Lorusso: The technology in the energy sector is evolving quickly. What we try to be mindful of when we finance something is whether there are potential advancements that are going to affect our future collateral value. It's difficult to predict what the advancements in technology are going to be. The equipment we finance and the transactions that we're involved with are of a scale and scope that would not be immediately affected due to the long lead time for capital intensive equipment. We have a short payback period to mitigate the duration of our exposure. The advancements in fracking are occurring rapidly, but they're occurring at a smaller-scale level.
So, for example, new drill rigs are being constructed to drill deeper, longer wells more quickly than they could previously, but once those rigs are put into service they will operate for 10 to 20 years. We are primarily financing this type of equipment with a short payback period to reduce the uncertainty of change. Improvements to the drilling fracking process occur mostly on a more micro level. It's not so much the change to the rig but the change to components and processes utilized by the rig. While we may not be financing those components, the rigs we do finance will utilize those components.
Our approach has been to take a higher-level view as to the direction that the market is moving in and within a shorter horizon to finance the newer generation of equipment that's replacing the older generation. We believe that any advancement in technology will be at a micro level that we will benefit from as they are brought to market. We believe that the equipment we finance is not subject to the more instantaneous changes that may occur in the marketplace; rather, our financing is consistent with the trends that we see the advancements in technology going.

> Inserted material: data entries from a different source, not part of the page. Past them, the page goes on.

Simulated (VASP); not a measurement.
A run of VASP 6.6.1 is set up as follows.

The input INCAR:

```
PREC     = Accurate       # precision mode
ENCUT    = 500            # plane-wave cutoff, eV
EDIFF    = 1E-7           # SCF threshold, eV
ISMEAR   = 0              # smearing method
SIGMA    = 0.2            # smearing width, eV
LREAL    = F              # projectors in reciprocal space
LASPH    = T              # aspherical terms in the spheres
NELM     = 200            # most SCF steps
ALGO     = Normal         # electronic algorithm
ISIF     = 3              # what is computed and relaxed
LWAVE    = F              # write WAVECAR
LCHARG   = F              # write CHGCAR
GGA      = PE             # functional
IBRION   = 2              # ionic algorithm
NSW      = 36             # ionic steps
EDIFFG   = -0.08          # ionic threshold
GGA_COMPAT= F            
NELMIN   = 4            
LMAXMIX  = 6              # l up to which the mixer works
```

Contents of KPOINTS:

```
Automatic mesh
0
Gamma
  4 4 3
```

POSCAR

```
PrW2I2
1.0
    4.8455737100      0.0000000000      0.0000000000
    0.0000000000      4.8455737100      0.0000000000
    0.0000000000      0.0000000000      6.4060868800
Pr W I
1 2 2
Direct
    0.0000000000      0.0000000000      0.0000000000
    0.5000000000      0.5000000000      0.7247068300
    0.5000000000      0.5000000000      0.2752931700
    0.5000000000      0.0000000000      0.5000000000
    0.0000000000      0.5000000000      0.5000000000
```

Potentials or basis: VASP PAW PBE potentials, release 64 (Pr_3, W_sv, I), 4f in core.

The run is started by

Equipment Finance Advisor: Private equity players have demonstrated interest in the energy sector for many years. How significant of a role will private equity investors play in the financing of equipment utilized for both the exploration and production of natural gas via fracking? Are these private equity investors competitive players for a company such as CIT Energy?
Lorusso: Private equity is a more recent player within the energy space, specifically oil field services, exploration and production. Over the past few years, private equity sponsors have seen the upside potential in the energy market, and as a result, have been increasing their level of investment activity. There were, of course, private equity sponsors that have been focused in energy for some time and have benefited in the early stages of the success in advancements here in fracking. Recently, more generalist-type equity sponsors that have not been so involved now see the opportunity for continued growth and are coming into the space. In doing so, they're also allowing for continued technology advancement because they're putting new capital to work and looking to put additional capital to grow the platforms that they're investing in.
We view this as a positive, especially with the private equity sponsors that we have strong relationships with. We're a beneficiary of their efforts as they acquire small private companies. We see that as an opportunity for us to finance their acquisitions, as well as the additional financing that’s needed as they make capital investments to grow these companies.
Equipment Finance Advisor: What is your outlook for the fracking industry over the next five years? Do you anticipate this industry will create a significant equipment financing opportunity for commercial finance companies in the U.S.?
Lorusso: The outlook is very positive. One thing that we are certainly cognizant of as we proceed with financing is the cyclicality of the energy industry. We’ve seen a run-up in oil prices, then a decline, then a run-up again and now it’s plateaued. These cycles and the commodity price of gas and oil affect the level of activity in drilling, production and related services. So, we're very cognizant of that as we proceed with financing. But right now we see a very good trend towards continued growth and level activity over the next five years.
U.S. production has been increasing about a million barrels of oil per day over the last couple years, and we see that continuing for the next few years. Production increases are a result of more drilling activity and more wells operating. All of this requires servicing, equipment and technologies to support it.
We see this trend continuing for the next three years and probably at least five years. It could level off at that stage, but certainly in that near period of time, it's a very positive outlook.